Yet, as you say, I feel it is necessary to emphasize that we Western women have some much less visible but just as real scars... I think that, too often, we assume we know the answers, that our way of thinking is "good" while any society where, for instance, women are oppressed, is "evil". It wouldn't be hard for someone in Afghanistan (or the other side of a South African town) to look at "Western life" and see rampant "evil" - divorce, teenage suicide, materialism... also, I realize more and more, a battle of the sexes that destroys both sexes.
Some of us, by God's grace, are growing out of these scourges. And yes, we certainly can lend some of our authority/recognition to other women. But then let it be not primarily as Americans or Afrikaners or Westerners but as children of God, who are having our minds transformed.

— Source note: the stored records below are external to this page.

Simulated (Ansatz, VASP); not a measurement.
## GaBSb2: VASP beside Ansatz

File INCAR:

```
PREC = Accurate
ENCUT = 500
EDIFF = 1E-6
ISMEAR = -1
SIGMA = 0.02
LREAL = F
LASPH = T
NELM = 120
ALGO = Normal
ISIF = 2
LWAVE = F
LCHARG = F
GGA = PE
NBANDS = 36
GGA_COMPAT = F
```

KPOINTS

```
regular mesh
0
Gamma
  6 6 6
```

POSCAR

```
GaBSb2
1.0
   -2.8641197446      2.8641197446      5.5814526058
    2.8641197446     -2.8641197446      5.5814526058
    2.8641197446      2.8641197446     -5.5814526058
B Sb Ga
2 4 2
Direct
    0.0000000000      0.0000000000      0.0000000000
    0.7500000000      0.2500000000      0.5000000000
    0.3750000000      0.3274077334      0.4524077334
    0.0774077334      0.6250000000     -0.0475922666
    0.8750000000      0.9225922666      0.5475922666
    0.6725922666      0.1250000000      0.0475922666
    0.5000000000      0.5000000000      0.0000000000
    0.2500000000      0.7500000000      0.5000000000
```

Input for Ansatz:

Posted by: Cara Meintjes on October 13, 2007

Camerin,

Thank you for showing us, here in America how
much we can do for our sisters all over the
world, by praying for them, each time they
enter our minds. The Lord of Lords can and
will do miracles when his people pray. Count
me in, to be a prayer warrior on behalf of the persecuted church.Thank you for opening our eyes. In His Glorious Name, ~Vicki

Posted by: Vicki on October 15, 2007

Ms. Courtney
I am thankful to Yahweh Almighty for people like you and the resorces that you have to help others, you make the words "Am I My Brother's Keeper" come to life, I will continually pray for you and your endeavors, as well as all the women all around the world for God's peace. When you live in a world of freedom it becomes hard to acknolledge that others suffer. Blessings to you and yours. May Yahweh lead your path, in his sons holy name.

Posted by: Noemi on October 17, 2007

Camerin - thank you for your passionate blog. While I truly was moved reading it (I share this same burden for hurting women), I share Cara's thought posted above that we must be sure our passionate service be not to any human culture or line of thought, but to God alone...

SO, in keeping with His Word which asks the older women to instruct the younger women, I give you this advice: Always check that the "freedom" you share with these hurting women is Christ's freedom and not worldly "liberation."

May God bless and keep you and enlarge your circle of influence!